In the suburb of Spandau, police are looking for a woman who has been handing out Christmas cakes laced with poison, reports daily tabloid BZ.

The lady, described as being around 50 years old, thin and with dark hair with wisps of grey, offered a bag of enticing treats to a Turkish man and his female companion.

The poisoned cakes. Photo: Polizei Berlin

Soon after they ate some of the biscuits though, the pair became sick and went to a doctor. A blood test revealed that the same chemicals as those found in rat poison were present in their bloodstream.

Luckily the dose was not high enough to cause lasting damage to their health.

Police advised in a tweet against taking food offered for free.

He'll huff and he'll puff

Meanwhile a wolf has been photographed inside the motorway ring around the city, the first time this has ever happened, reports Tagesspiegel.

A hunter used a night vision camera to snap the wolf in the Brandenburg forest as it was about to pick up some apples from beneath the trunk of a tree.

Wolves are being spotted more and more often across Germany. But they are especially common in the east where they cross over from forests in Poland and the Czech Republic.

Kay-Uwe Hartleb the voluntary wolf commissioner in the area said he thought it was a young animal due to the size of its legs.

“Young wolves don’t have a map in their heads. When they sense that the way they’re going is becoming too crowded then they turn round,” he reassured the Berlin daily.
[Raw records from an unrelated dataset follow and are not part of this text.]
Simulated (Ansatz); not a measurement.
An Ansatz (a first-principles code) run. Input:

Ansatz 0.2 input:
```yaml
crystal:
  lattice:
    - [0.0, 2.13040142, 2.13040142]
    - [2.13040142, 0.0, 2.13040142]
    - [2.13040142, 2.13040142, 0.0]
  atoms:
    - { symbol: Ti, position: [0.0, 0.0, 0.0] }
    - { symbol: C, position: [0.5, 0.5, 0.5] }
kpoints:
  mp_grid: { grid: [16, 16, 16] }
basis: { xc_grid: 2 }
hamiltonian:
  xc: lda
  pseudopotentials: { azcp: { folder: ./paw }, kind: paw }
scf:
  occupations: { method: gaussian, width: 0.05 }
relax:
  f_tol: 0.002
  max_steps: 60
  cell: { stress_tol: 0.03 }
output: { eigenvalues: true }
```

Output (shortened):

But local hunter Wolfgang Brückner was more concerned by the development.

“They are coming ever closer to humans,” he warned.

“The population is on the rise. They go wherever they find wild boar. But I’m asking myself what happens when they don’t find any more boar to eat."

Let’s just hope there are no old women living in Brandenburg forests who are paid visits by granddaughters wearing hooded red coats.